Various improvements

2026-03-31 10:42:30 +01:00 · 2026-03-31 10:42:30 +01:00 · 876eb6a759
commit 876eb6a759
parent 2090268754
5 changed files with 98 additions and 72 deletions
--- a/scraper/realtime_trains.py
+++ b/scraper/realtime_trains.py
@ -1,14 +1,11 @@
 """
 Scrape GWR trains from Bristol Temple Meads to London Paddington using Realtime Trains.

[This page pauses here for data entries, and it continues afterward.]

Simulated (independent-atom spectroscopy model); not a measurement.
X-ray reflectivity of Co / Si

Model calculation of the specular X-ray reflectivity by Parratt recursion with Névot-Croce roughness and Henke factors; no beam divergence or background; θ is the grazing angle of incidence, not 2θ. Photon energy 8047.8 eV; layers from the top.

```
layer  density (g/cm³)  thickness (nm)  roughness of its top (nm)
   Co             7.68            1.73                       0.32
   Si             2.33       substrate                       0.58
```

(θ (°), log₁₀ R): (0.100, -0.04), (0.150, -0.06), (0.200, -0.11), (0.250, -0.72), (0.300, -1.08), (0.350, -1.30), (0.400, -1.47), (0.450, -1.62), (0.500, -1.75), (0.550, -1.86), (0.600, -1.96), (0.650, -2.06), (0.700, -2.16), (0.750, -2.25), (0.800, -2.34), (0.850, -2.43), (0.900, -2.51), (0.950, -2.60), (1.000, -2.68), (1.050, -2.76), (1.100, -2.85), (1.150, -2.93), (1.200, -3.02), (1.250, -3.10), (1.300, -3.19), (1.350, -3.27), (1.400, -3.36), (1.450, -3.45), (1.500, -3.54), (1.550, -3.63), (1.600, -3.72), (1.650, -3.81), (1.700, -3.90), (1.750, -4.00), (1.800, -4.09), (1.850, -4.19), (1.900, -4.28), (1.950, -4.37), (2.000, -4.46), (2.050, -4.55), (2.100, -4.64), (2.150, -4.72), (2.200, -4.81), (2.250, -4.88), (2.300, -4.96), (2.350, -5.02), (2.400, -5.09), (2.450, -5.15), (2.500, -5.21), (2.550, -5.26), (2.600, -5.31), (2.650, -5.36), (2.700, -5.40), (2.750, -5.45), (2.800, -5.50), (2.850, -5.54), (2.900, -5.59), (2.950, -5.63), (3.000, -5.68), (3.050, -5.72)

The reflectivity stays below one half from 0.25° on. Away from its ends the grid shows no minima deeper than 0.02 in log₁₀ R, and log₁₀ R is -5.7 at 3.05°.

-Uses httpx (not Playwright) with browser-like headers.
-
-Two fetches run concurrently:
+Two fetches:
  BRI/to/PAD  → departure times from Bristol (div.time.plan.d)
  PAD/from/BRI → arrival times at Paddington (div.time.plan.a)
 Matched by train ID (div.tid).
 """
-import asyncio
 import re
 import httpx
 import lxml.html
@ -71,26 +68,19 @@ def _parse_services(html: str, time_selector: str) -> dict[str, str]:
    return result


-async def fetch(date: str, user_agent: str = DEFAULT_UA) -> list[dict]:
-    """Fetch GWR trains concurrently; returns [{'depart_bristol', 'arrive_paddington'}]."""
+def fetch(date: str, user_agent: str = DEFAULT_UA) -> list[dict]:
+    """Fetch GWR trains; returns [{'depart_bristol', 'arrive_paddington', 'headcode'}]."""
    headers = _browser_headers(user_agent)
-    async with httpx.AsyncClient(headers=headers, follow_redirects=True, timeout=30) as client:
-        r_bri, r_pad = await asyncio.gather(
-            client.get(BRI_TO_PAD.format(date=date)),
-            client.get(PAD_FROM_BRI.format(date=date)),
-        )
+    with httpx.Client(headers=headers, follow_redirects=True, timeout=30) as client:
+        r_bri = client.get(BRI_TO_PAD.format(date=date))
+        r_pad = client.get(PAD_FROM_BRI.format(date=date))

    departures = _parse_services(r_bri.text, 'div.time.plan.d')
    arrivals   = _parse_services(r_pad.text, 'div.time.plan.a')

    trains = [
-        {'depart_bristol': dep, 'arrive_paddington': arr}
+        {'depart_bristol': dep, 'arrive_paddington': arr, 'headcode': tid}
        for tid, dep in departures.items()
        if (arr := arrivals.get(tid))
    ]
    return sorted(trains, key=lambda t: t['depart_bristol'])
-
-
-def get_gwr_trains(date: str, user_agent: str = DEFAULT_UA) -> list[dict]:
-    """Synchronous wrapper around fetch() for CLI/testing use."""
-    return asyncio.run(fetch(date, user_agent))